## A couple of quick thoughts on statistical computing

I just read an article on a faster Gibbs/slice sampler algorithm and it sparked the following thoughts:

1. Faster convergence is not just about speed, it’s also about having confidence that your results are correct. The worst thing about not having a good algorithm is never knowing whether I’ve really fit the model I’m trying to fit. The next worst thing is that then I don’t have the confidence to go to the next, more complicated, model I’d like to try.

2. The researchers run things for 10,000 iterations. In statistical simulation research, 10,000 is a small number of iterations. But in practice, 10,000 can take a long time. If the algorithm is as efficient as claimed, wouldn’t 1000 be enough? This might sound silly but in big problems–or in routine analyses–you don’t necessarily want to wait for 10,000.

1. Corey says:

Could you post a reference or a link to the article?

2. Andrew says:

Corey,

I reviewed the article for a journal so I'm not supposed to post it. If the authors want to post it, that would be fine with me.

3. Jouni says:

Some more thoughts about Markov chain sampling.

I start first to think how many independent draws I would like to have. Say 1000. If I don't know anything about the convergence in the particular inferential situation (model+specific data set), I first run with thinning rate 1 and discard the first half of the simulations. If the chains seem to be running too slowly, I increase the thinning rate (doubling it) and rerun – and repeat until I get to approximate independence. I monitor the R-hat to decide whether we have good enough convergence to stop, after which I also want to take a quick look at the trace plots (because I like Jackson Pollock’s works).

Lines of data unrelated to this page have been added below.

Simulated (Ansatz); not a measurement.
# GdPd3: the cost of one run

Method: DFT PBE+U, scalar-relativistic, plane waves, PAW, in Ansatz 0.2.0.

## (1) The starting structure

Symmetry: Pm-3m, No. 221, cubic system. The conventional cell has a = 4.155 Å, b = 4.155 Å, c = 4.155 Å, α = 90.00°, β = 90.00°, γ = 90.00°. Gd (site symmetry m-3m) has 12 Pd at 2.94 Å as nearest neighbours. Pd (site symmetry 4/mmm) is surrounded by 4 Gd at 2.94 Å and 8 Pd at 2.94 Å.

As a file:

This is an algorithm that can be automated for reasonably uncomplicated problems. It could of course happen that a model fit takes too much time, but then I stop and try to improve the convergence by reparameterization. I might get lucky and get good convergence at thinning rate 1 or then I could end up with thinning rate 16. But I’m not really interested how many iterations I ended up doing.

My point is that in general I don't want to start with the question that how many iterations I need: this is too much dependent on the choice of model+data itself. If I want to re-fit the model to a new set of data, my assumptions about the size of burn-in period and number of iterations may be not valid any more.

All I want is a sample of a certain size, not to "run 10,000 iterations". Perhaps it would be best to think, from the start, about the number of iterations (per chain) needed in terms of multiplies of the desired sample size (per chain)? That is, essentially, the thinning rate.

4. mike says:

which article is this? please provide a reference. thanks!

5. Andrew says:

Jouni,

I agree with you. I think that researchers in simulation methods simply assume large number of iterations without thinking about the question, because they're focused on research on efficiency (which requires lots of simulations to make really sure) rather than on applications.

But, more to the point, what's up with Autograph?

6. David says:

I've got a random question for you. This may sound like gobbledegook, so feel free to say that.

I have a dataset. I want to construct a model. If I do the usual thing, I arrive at some set of [polynomial|fourier|…] coefficients which I regard as 'exact', then talk about how the data is distributed with respect to the model [by talking about correlation coefficient|residuals|…].

How should I think about it if I want to characterize the uncertainty of the coefficients. I have a process where the underlying mechanics are not constant, but have some [polynomial|periodic] variation. I want to regard the data as exact, and talk about the distributions of model coefficients.

Likelihood jumps out as the first answer, but in general, it doesn't normalize [this is why we talk about likelihood ratios, right?]. The chi-squared test doesn't let me relate directly to the coefficients themselves. So, I'm stuck.

In the end, the graph of the temperatures showed a pretty strong periodicity over 400k years [annual samples], but at the end it's a little wonky. I want to see how out of whack those ~10k years are with respect the rest of they samples [so I need to understand the distribution of the possible amplitudes and frequencies].

7. David says:

Whoops. The last paragraph of my comment looks like it comes out of the blue. I was thinking, but failed to mention, about the Vostok ice core data, in particular the temperature reconstructions from them.